Fourth - wear-levelling reservation: Depending on your BIOS the kernel may 
see parts of your drive which should usually be hidden (host protected area, 
HPA). If the HPA is visible, you should take that into account. 128GB SSDs 
usually have an HPA of 8GB accounting for 120GB. Depending on the 
manufacturer, they are announced with 120 or 128GB size. Recommendation: Use 
only 120GB. Better leave some extra spare space. It helps performance and 
live-time of the drive, especially when under write heavy applications. 
General recommendation is to use only about 80% of the drive calculated form 
the native size (read: including HPA). 256GB drives usually are sold as 
240GB but they are 256GB native. 512 is 500, and so on. There may be 
"strange" sizes like 480 which are simply multiples of the lower variants 
(because they are RAID-striped internally for better performance, like 4x 
120, so calculate 4x128GB natively). This is only a general abstraction, 
don't take it as law. Manufactures may follow different strategies. But it 
is generally not a bad idea to take this formula into account.

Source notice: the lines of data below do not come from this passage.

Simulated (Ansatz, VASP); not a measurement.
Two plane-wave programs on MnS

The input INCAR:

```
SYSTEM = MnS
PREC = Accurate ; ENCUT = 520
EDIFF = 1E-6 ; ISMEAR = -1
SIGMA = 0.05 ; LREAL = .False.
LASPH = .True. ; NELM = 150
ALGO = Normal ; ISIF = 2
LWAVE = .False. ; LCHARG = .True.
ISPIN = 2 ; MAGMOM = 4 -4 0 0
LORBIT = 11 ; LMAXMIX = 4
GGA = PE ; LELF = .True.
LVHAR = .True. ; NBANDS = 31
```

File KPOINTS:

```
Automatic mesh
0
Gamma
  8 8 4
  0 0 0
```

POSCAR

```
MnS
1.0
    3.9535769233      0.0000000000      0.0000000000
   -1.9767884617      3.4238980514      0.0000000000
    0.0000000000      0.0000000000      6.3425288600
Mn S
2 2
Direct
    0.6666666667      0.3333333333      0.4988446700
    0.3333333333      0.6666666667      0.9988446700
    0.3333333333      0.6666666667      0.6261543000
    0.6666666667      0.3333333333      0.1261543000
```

Take note, that when you reformat according to this recommendation, you have 
to trim your drive to take advantage of this. You can use "blkdiscard" for 
this to selectively or completely trim the drives. Proceed with care, take 
backups first. If used wrong, it will eat your data or even kill your kitty.

Apart from that, I've heard about discard problems with the Evo series from 
different sources. Samsung lately updated some firmwares, with the caveat 
that for some users that bricked their drives. Samsung will replace those 
drives. But at least it told me not to trust Samsung too much. In my job we 
also had a lot of problems with those drives in the past regarding SATA 
problems, performance problems (also in Windows), computer freezes, 
bluescreens. Most of them were fixed by BIOS and firmware updates, some 
others by using a high-quality SATA cable. So from my experience I'd check 
for such issues, too (especially the cable issue since SSDs can use higher 
SATA rates). We had good experience with SanDisk so far (read: no problems 
yet). I cannot say anything about other manufacturers.

I myself am using a Crucial MX100 128GB and am generally happy with it, 
except that writing is a bit slower compared to similar sized drives from 
other manufactures. But writing is not my primary target, and with bcache 
write-back it is still a lot faster than to HDD natively. I'm perfectly 
happy with its stability and reliability. And seeing that this drive didn't 
need a single firmware update yet since it is based off a (for Crucial) well 
known and established controller, speaks for stability. You cannot say that 
about Samsung although they offer great drives performance-wise. Personally 
I can recommend Crucial, tho on a broader range I don't have much experience 
with it wrt/ reliability.

Anyways: Your warning is well placed here regarding bcache and caching 
strategies. One should take it into account.

PS: I've used a block size of 4k and bucket size of 2M for my bcache setup. 
Probably it makes a difference. Other people here may give a deeper insight 
and maybe even explain why bcache defaults to 2k and 1M.

-- 
Replies to list only preferred.